Sunday, January 30, 2011

"Pearl of China"

Anchee Min was born in China in 1957 and came to the U.S. in 1984.  Her literary debut "Red Azalea", a memoir of growing up in China at the time of the Cultural Revolution, established her as a popular and respected author. Her subsequent books include memoirs and historical novels. "Pearl of China", her most recent book is historical fiction and tells the story of Pearl Buck, the Nobel-prize winning American writer whose best work portrayed the people and the land of China in the twentieth century.

In an author's note in that book, she explains:

"In setting out to tell Pearl Buck's story I faced a number of challenges. I wanted to convey the full sweep of Pearl's life, but I wanted to see her as my fellow Chinese saw her."

She accomplishes this by telling "Pearl's story through her relationship with her actual Chinese friends."

The result is a warm, respectful look at the life and experiences that became distilled into Pearl Buck's books, admiring but also attentive to the contradictions and ambiguities of Pearl Buck's life and her relationship to China. In describing Pearl's Chinese friends from childhood on, Min also is able to tell the story of China in the twentieth century, including the decades after Pearl returned to the United States in 1937.




As I engaged this book,  I became fascinated by the many facets of cultural identity and cultural translation that it contains. Anchee Min, a Chinese daughter of the Cultural Revolution who came to America and became a best-selling author, in English, of books about China tells the story of a woman from her parents' generation who was American but grew up in China and became famous telling the world about China in English. Not only could I appreciate the appeal that Pearl Buck had for Anchee Min but I also enjoyed Min's exploration of the Chinese world in which Pearl lived and wrote.

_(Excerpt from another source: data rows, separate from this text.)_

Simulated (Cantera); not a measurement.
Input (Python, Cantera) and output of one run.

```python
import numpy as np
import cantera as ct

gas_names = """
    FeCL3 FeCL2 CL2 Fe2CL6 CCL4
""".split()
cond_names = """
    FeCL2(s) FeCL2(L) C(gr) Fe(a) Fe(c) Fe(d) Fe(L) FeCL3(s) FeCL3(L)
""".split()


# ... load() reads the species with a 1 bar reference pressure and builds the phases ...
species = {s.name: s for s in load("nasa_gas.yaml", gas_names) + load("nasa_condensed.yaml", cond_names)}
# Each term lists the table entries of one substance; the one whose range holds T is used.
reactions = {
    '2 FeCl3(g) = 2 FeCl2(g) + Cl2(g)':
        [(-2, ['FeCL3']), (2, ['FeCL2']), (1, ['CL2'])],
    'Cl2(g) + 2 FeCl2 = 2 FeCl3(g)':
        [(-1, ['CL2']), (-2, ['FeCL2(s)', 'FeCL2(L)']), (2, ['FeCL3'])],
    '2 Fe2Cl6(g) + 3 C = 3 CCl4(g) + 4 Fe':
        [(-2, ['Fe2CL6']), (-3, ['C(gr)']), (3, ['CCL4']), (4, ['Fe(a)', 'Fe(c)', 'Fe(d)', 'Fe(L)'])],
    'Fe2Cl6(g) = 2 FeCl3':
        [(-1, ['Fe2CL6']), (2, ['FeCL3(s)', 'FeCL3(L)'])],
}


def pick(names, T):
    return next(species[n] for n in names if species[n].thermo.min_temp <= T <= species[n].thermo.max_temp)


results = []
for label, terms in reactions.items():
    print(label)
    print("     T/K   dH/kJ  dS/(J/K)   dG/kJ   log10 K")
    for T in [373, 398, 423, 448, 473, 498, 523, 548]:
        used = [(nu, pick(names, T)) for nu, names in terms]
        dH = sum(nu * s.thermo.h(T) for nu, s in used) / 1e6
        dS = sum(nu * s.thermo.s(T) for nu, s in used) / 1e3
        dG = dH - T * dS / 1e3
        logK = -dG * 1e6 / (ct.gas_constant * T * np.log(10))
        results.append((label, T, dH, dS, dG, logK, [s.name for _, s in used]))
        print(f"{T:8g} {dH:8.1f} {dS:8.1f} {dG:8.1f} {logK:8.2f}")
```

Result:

I learned much from Min's book about how it came that Pearl Buck was ultimately rejected by China's communist culture, suspected in the United States for what were seen as leftist views, and marginalized by the literary establishment in the United States. Pearl Buck's treatment by the Chinese communist political and cultural leaders is part of a larger story of Chinese authors and intellectuals who had helped bring about a revolution but who were subsequently rejected and silenced.

As I read, I began to wonder how and when Anchee Min learned about Pearl Buck? Had she encountered her work in China? In Chinese? Or was it only after Min came to the United States and became proficient in English that she encountered Pearl Buck's China?

In the Author's Note that follows the book, Anchee Min explains that as a teenager, she was made to denounce Pearl Buck as part of Madame Mao Tse Tung's campaign to discredit Pearl Buck while she was still alive and was attempting to visit China with the Nixon-Kissinger visit in 1971. Min followed instructions as she copied lines from the newspaper like, "Pearl Buck insulted Chinese peasants therefore China" and "She hates us therefore is our enemy." Of course, she knew very little about Pearl Buck and noted that  she was not permitted to even read "The Good Earth" to understand what she was denouncing.

Years later, at a book reading of "Red Azalea" in Chicago, a woman came up to Min and presented her with a copy of "The Good Earth", explaining that Buck had taught her to love the Chinese people. Min read the book on the flight from Chicago to Los Angeles and was moved to tears. "I couldn't stop myself because I remembered how I had denounced the author. I remembered how Madame Mao had convinced the entire nation to hate Pearl Buck. How wrong we had been! I had never encountered any author, inlcuding the most respected Chinese authors, who wrote about our peasants with such admiration, affection, and humanity."

Read "Pearl of China." You will meet two remarkable women, Pearl Buck and Anchee Min, who didn't meet in life but who now meet through art and history and who, together, have important stories to share with us.